During the late 19th century, John Singer Sargent (1856–1925) was the most fashionable portrait painter in England and the United States. An example of his iconic style, his Portrait of Thérése, countess Clary Aldringen (1896) is now on view at the Getty Center in the West Pavilion, Gallery 202, on generous long-term loan from Renée and Lloyd Greif. To remember Sargent on the 85th anniversary of his death (yesterday, April 14), I asked Scott Schaefer, senior curator of paintings at the Getty, to join me in the gallery for a look at this stunning—and sizeable—portrait.

Portrait of Therese, countess Clary Aldringen / Sargent

Portrait of Thérèse, countess Clary Aldringen, John Singer Sargent, 1896. Oil on canvas, 90 x 48 in. (228.6 x 121.9 cm). Renée and Lloyd Greif, Los Angeles, California

Sargent was a prolific painter, creating roughly 900 oil paintings in a variety of genres, and he quickly became the leading portrait painter of his day. What set him apart from his contemporaries?

First of all, his internationalness. He was an American artist who never lived in America. He spoke four different languages: French, Italian, German, and English—with an English accent, I might add—and therefore he could speak to the clients in their native language. He had also trained with the great portrait painter working in Paris, Carolus-Duran. But, given the fact that there was severe criticism of some of his portraits at the Paris salon, he decided to set up shop in London and people came to see him there.

Being a great portraitist is essentially doing what a patron wants. After all, a portrait is a combination of the artist working with what the patron has, and with how the patron imagines themselves to be seen, and he was able to do that with an extraordinary flair. As a result he became a very fashionable, very successful, and a very sought-after portrait painter.

How would you characterize his style?
Well, he paints with lightning speed, which you can see in looking at any of his pictures. He loved the sheer materiality of paint; he loved the brushes actually moving across the surface of the canvas. And he gave a kind of elegance and sophistication to his sitters that they may not have actually had. After all, what we know about Sargent’s sitters is based on what Sargent was able to reveal to us!

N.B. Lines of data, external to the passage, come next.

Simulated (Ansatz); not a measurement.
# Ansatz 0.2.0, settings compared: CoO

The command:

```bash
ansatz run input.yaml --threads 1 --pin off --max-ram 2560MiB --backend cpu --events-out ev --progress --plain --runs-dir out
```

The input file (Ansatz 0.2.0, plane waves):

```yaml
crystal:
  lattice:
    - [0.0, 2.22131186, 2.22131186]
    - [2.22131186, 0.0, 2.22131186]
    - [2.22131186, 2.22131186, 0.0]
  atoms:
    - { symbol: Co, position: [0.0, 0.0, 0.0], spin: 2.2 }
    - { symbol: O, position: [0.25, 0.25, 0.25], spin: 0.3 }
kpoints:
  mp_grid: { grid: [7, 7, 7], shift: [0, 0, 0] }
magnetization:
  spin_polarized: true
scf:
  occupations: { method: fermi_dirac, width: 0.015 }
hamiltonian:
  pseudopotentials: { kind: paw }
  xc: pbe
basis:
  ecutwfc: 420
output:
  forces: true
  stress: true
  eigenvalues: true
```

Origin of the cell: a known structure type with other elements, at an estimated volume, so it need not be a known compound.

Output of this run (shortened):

In the case of this particular portrait of Thérèse, countess Clary Aldringen, she’s obviously very proud of her height, grace, and her very tiny waist. By emphasizing her shoulders in the dress that he’s put her in, and by emphasizing the broadness of the sofa that she stands in front of, she looks even thinner and taller to us, and we find it possible to imagine she might have actually had an 18-inch waist. She was married in 1885 and had three children almost immediately, so you’re seeing a portrait of her after she’s had three children.

The countess seems to invite us into her luxurious environment. The natural assumption is that this is her home, but it’s actually not?

It’s the artist’s studio and these are studio props, but he is able to make them appear as though they are part of her environment, not his environment. One of her children actually tells us that while she appears to be gesturing for you to come into her space, she actually had a cigarette between her index finger and her second finger.

The Sargent painting is on view in the same gallery as Winterhalter’s Portrait of Princess Leonilla (1843) and Tissot’s Portrait of the Marquise de Miramon (1866). What sort of dialogue were you hoping to create between these elegant 19th century portraits?

Gallery 202, with Franz Xaver Winterhalter's Princess Leonilla looking on at left

Gallery 202, with Franz Xaver Winterhalter's Princess Leonilla looking on at left

You have three very attractive women painted by three very different artists. Tissot was a French artist who moved to London; he certainly must have known Sargent because they lived in the same neighborhood in Chelsea. Winterhalter was a German artist living in Paris who also painted international figures, so what you have here is the beginning of this extraordinary internationalness of artists painting for all different nationalities.

While the countess seems right at home alongside the princess and the marquise, does an American artist like Sargent belong in the European paintings galleries?
As I always say, Sargent was American by the fact that his parents were born in America, but he himself was born in Florence. He lived in Italy, Germany, France, ended up living in England, and actually only came to America very few times for very short periods. He was offered British citizenship, but for whatever reason he decided not to accept, so he remained an American citizen and we list him as an American.